In addition to her parents, Amy has an older brother who is named A.J. He is eight years old. The family lives in a two-bedroom apartment in the greater Dallas area. The children share a bedroom, which is decorated with both dolls and cars to accommodate both genders. They also have a television in their room that is they use for both watching and video gaming. I specifically chose this child because of her enormous sense of curiosity.
Amy can run, walk up stairs with help, and jump off of the floor with both feet. According to the textbook, this is normal large motor development for a two-year-old (Manis, 2017). During my observation, she used different coloring crayons, picked up small beads (with adult supervision to prevent swallowing), played with blocks and displayed a multitude of other skills which require the workings of the small muscle groups. She engages in coloring and drawing pictures, and even has a few on display on her parent’s apartment walls!
According to her mother, Amy is a normal, healthy, growing girl. There were no reports of problems during her infancy. One complaint her mother had, however, was the fact that Amy periodically wakes during the night and will wander into her parent’s bedroom to sleep. Feeding time can be a difficult time for the family, according to Mom. Amy, if given the opportunity according to her parents, would rather eat McDonald’s chicken nuggets day in and day out.
Amy is in the Mental Representation Phase of Piaget’s Sensorimotor Stage according to the textbook (Manis, 2017). She can remember where objects were last placed and recall them again after a few minutes have passed. According to her father, Amy loves to sing. When her mother presents her with a new song, she listens carefully and intently and watches her mother’s lips as she is singing.
Another example of cognitive learning at work is the fact that her parents are now getting her ready for potty training. According to Mom, she shows intense curiosity when it’s time “to go” with Mom and observes closely what is being done. Mom stated that she has been known to lose interest in the task, but responds well when Mom and Dad provide positive reinforcement for voluntarily sitting on the training potty with a diaper still on.
Amy can speak 2-3 word sentences. She can express what she wants and responds positively when her parents or caregivers need to correct phrasing. She repeats what was said and nods to indicate that she understands. Though Amy can almost completely finish the “Alphabet Song,” she still on occasion needs assistance in completing it in its entirety.
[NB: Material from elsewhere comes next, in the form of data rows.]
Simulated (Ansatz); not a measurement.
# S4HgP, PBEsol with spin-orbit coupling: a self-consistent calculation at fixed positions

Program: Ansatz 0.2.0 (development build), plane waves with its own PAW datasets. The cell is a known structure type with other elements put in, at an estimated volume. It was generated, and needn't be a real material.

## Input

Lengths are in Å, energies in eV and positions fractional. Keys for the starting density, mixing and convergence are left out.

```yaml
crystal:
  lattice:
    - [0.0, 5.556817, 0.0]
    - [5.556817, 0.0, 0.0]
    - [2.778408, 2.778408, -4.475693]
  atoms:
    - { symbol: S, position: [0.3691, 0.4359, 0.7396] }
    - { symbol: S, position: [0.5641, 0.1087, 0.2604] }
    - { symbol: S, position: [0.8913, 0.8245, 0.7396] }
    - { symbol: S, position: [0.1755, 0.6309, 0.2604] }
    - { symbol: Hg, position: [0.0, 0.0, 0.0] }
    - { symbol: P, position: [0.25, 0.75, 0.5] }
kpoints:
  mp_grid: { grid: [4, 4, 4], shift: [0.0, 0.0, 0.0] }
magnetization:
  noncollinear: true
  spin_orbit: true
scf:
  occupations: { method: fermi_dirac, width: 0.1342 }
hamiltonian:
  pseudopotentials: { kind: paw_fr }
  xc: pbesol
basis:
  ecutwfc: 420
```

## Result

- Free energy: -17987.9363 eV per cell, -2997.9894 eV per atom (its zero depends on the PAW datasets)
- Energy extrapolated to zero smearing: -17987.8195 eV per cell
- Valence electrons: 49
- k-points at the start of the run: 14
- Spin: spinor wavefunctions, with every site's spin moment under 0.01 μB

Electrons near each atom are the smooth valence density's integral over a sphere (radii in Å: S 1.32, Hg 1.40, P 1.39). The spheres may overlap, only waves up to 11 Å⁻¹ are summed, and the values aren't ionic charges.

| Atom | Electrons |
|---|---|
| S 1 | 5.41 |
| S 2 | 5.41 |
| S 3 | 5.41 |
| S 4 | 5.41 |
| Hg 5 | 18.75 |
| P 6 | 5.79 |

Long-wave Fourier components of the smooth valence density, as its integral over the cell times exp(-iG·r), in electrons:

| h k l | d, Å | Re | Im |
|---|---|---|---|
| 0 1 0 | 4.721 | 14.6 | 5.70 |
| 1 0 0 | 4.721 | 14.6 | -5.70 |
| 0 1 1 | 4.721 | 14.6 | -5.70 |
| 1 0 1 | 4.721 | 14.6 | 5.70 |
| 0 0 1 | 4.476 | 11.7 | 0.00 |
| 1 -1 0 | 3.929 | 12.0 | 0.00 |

Currently, at age two, Amy attends daycare and is kept in a room with other two-year-olds. It has been recorded that Amy is definitely one of the more dominant children in her classroom. According to her caregiver, she often has a hard time sharing and recently has been labeled a “bully” due to her constant efforts to keep all of the toys to herself. Amy’s parents stated that they found this interesting because she doesn’t seem to have this problem at home with her older brother.
When asked to share, or acknowledge, that another classmate would like to play with a toy, Amy (according to her caregiver) has a tantrum and doesn’t understand the concept of sharing. Consequently, she spends a lot of time in the time-out chair. According to our textbook, toddlers are becoming more independent, and it is typical for them to show some aggression towards other children (Manis, 2017).
Amy is being reared in a two-parent home with an older brother who is eight. The total household size is four. Because both parents work outside of the home, Amy attends a full-day preschool program at her church. The SES of the family has allowed for many opportunities for both A.J. and Amy.
I observed the parents bicker in front of the children. According to the textbook, it is important for adults to model appropriate social behavior, so this may account for some of Amy’s behavior with her classmates; as children often imitate what their parents say and do (Manis, 2017).
In summation, I strongly believe that Amy benefits greatly from her family’s SES status. The household income affords the family the ability to go out and explore on many levels; from going to the neighborhood park, the local petting zoo, amusement parks, and her daycare. I believe that a child of Amy’s caliber should continue to be encouraged to do positive things.
As an infant, her parents surrounded her with multiple stimuli which I feel contributed greatly to her physical and cognitive development. Amy was not limited to just a mobile hanging over her bed, but also had building blocks, computer aides, books, markers, crayons, stickers, flash cards, and an equally curious older brother who helped push her along.
I chose this child, because of her sense of curiosity and show of an immense amount of courage when it comes to facing new challenges. Although she is often reluctant to share with other children, she has no problem inquiring about her surroundings and people in them. She would either sit and observe other children at play or sit and observe the “new adult” in the room. But, it wouldn’t be long before she was making her way over to the newcomer and engaging them. It is important that her parents and caregivers work with her on developing positive social skills.
The learning environment I feel best suited for Amy is one that developmentally appropriate and academically challenging. She can learn quickly and retains information for long periods of time. An environment that has multiple stimuli and visual aids will be conducive to Amy’s development.
The ideal learning environment for Amy should also include adults who can provide role models in the nurturing treatment of the children, and the use of non-threatening communication strategies. That supportive environment is currently lacking in her home and should be improved there. Although her diet may present a challenge from time to time, I observed no signs of developmental delays, but it would be beneficial for her for the family to work on improving her nutrition. If Amy’s parents and teachers work with her, she has a promising future.
Here you place your APA reference for the textbook (The Dynamic Child)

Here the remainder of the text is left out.